Light rare earth elements comprise of lanthanum, cerium, praseodymium, neodymium, samarium, europium.
But, most of the metals on China’s list, are in the medium — gadolinium, yttrium, terbium, and dysprosium — and heavy variety, which include holmium, erbium, thulium, ytterbium, lutetium. Further, they are primarily used in defense, energy, and automotive industries, crucial sectors for the US.
Rare earth elements are crucial for many advanced US defense technologies, including F-35 fighter jets, Virginia and Columbia-class submarines, Tomahawk missiles, radar systems, Predator unmanned aerial vehicles, and Joint Direct Attack Munition smart bombs.
For instance, each F-35 fighter jet contains over 900 pounds (400 kg) of REEs. An Arleigh Burke-class DDG-51 destroyer requires approximately 5,200 pounds (2,358 kg), while a Virginia-class submarine uses around 9,200 pounds (4,173 kg), according to the Center for Strategic and International Studies.
How China came to dominate the rare earth market
China controls roughly 69% of global rare earth production and nearly 90% of processing capacity, according to the US Geological Survey’s 2024 data. It also holds about 49% of the world’s 90 million tons of known reserves of rare earth elements.
Its closest competitor, Brazil, houses only 21 million tons, while India has 6.9 million, Australia 5.7 million tons, Russia, 3.8 million tons, and Vietnam with 3.5 million tons. Meanwhile, the US, Greenland, and Tanzania each account for 2% of global rare earth reserves.
China can produce all of the 17 REEs on the periodic table ever since it discovered its first and largest reserve in 1927 in the Inner Mongolia Autonomous Region
Its main production hub, the Bayan Obo mine in Inner Mongolia, accounts for nearly 84% of China’s total reserves and 38% of global reserves and 83.7% of China’s.

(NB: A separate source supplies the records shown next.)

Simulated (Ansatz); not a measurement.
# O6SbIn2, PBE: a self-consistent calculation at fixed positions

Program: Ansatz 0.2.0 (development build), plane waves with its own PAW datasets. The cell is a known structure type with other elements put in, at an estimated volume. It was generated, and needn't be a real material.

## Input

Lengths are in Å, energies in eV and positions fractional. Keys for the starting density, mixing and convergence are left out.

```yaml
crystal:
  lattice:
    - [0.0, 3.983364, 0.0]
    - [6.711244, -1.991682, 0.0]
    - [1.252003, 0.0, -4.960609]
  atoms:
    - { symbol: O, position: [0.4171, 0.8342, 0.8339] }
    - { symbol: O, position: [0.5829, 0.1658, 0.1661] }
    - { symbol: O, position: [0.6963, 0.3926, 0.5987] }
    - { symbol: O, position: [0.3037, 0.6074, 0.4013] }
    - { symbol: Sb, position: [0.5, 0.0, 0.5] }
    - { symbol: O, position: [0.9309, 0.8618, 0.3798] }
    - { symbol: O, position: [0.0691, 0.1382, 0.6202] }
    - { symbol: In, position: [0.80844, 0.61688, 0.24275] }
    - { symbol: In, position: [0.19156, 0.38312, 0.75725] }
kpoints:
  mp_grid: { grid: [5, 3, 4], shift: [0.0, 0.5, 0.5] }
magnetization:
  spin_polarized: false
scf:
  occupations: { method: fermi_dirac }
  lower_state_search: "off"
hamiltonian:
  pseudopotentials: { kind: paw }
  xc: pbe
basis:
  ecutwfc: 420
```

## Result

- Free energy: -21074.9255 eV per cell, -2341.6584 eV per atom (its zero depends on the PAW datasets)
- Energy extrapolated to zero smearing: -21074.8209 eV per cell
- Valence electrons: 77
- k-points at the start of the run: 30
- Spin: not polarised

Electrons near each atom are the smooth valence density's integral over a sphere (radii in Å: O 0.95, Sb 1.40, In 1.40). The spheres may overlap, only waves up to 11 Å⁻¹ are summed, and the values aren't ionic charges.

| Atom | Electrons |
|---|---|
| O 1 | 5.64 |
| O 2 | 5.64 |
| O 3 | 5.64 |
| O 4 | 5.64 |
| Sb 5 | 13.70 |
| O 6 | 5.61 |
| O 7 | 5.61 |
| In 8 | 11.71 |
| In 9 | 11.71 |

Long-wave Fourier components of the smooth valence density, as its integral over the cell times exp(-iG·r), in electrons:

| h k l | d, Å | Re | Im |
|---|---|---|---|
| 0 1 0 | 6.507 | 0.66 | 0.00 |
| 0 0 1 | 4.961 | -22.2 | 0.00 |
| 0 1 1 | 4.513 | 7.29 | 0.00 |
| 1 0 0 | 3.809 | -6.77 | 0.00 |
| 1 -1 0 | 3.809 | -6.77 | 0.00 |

This dominance is no accident. Beijing has been making strategic investments for decades, while following lenient environmental policies that undercut competitors on both cost and scale.
How dependent is the US?
The US relies entirely on imports for certain rare earths. It has 100% import dependence on yttrium, with 93% coming from China. It also has an 80% import dependence for all rare earth compounds and metals, 56% of which are sourced from China.
The Center for Strategic and International Studies (CSIS) says China accounted for 99% of heavy rare earth processing globally. Until 2023, a refinery in Vietnam provided a minimal alternative — but it was shut down in 2024 due to a tax dispute, leaving China with an effective monopoly over supply.
As a result, there are currently no viable import alternatives for four of the seven minerals on China’s restricted list: dysprosium, terbium, yttrium, and lutetium.
To reduce its reliance the US has also started taking steps to boost rare earth production.
In its 2024 National Defense Industrial Strategy, the Pentagon set a goal to establish a complete a comprehensive supply chain by 2027, especially for its defense industry needs. Since 2020, it has invested over $439 million toward that aim.
MP Materials received $9.6 million to build a light rare earth separation facility in California and another $35 million in 2022 for a heavy rare earths processing plant — both the first of their kind in the US.
Still, production of neodymium-praseodymium (NdPr) oxide was miniscule compared to China in 2024, according to CSIS.
Lynas USA, a subsidiary of Australia’s Lynas Rare Earths, also received more than $150 million in US government support to build separation facilities. In January 2025, USA Rare Earths produced its first sample of dysprosium oxide, but the achievement remains lab-scale.
Despite these moves, experts say the US remains years away from scaling up to meet domestic needs and reducing dependence on China.